This is why Mailata talks about him like he’s his dad, jokes about him, and puts him in a Stoutland University T-shirt. Why Kelce talks about his energy with reverence. Why Seumalo talks about how free he feels on the field. Why Johnson talks about looking like a fool if he gets something wrong. And why Jurgens wishes me good luck on my fool’s errand of figuring Stoutland out. Because there isn’t much to figure out, really. There is no secret sauce. There’s just a very good coach who loves what he does, has been doing it for a long time, and knows what each unique situation and player demands. Scheme, technique, relationships, evaluation. Relentless, detailed, emotional. Stoutland told me my question wasn’t that tough, but it really was—because he does it all so well.

Kelly tells me one final Stoutism that I’ve never heard before: “the big sombrero.” Stout uses the big sombrero to identify the offensive lineman with a particularly big responsibility on any given play. The isolated tackle in pass protection when the rest of the line slides the other way, the single block on a running scheme full of double-teams—that guy is wearing “the big sombrero.”

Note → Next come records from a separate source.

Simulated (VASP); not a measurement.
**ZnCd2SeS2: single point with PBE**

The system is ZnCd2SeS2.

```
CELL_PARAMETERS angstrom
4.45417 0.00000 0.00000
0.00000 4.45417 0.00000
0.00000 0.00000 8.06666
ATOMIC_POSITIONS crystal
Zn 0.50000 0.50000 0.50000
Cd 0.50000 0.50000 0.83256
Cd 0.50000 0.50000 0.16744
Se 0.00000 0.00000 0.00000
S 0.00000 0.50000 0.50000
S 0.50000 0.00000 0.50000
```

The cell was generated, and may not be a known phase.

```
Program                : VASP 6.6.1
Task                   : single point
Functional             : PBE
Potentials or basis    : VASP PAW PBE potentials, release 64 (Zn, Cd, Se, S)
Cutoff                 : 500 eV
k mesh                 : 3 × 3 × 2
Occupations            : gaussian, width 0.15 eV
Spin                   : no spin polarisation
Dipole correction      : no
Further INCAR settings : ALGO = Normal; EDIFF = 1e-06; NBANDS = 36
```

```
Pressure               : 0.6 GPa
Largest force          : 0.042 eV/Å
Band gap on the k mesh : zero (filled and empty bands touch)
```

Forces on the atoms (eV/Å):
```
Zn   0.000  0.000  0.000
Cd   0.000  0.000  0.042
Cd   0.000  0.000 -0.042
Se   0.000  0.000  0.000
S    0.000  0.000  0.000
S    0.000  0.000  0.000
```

A lot of stars will take the field for the Eagles on Sunday. Jalen Hurts, A.J. Brown, Darius Slay, Haason Reddick. But in the story of how the Eagles got here, don’t forget about Stoutland and the moments when he wore the big sombrero. The responsibility he’s had, day in and day out, to build the league’s most dominant offensive line, to power yet another Philadelphia Super Bowl run through the trenches. Don’t forget that we’re watching one of the greats.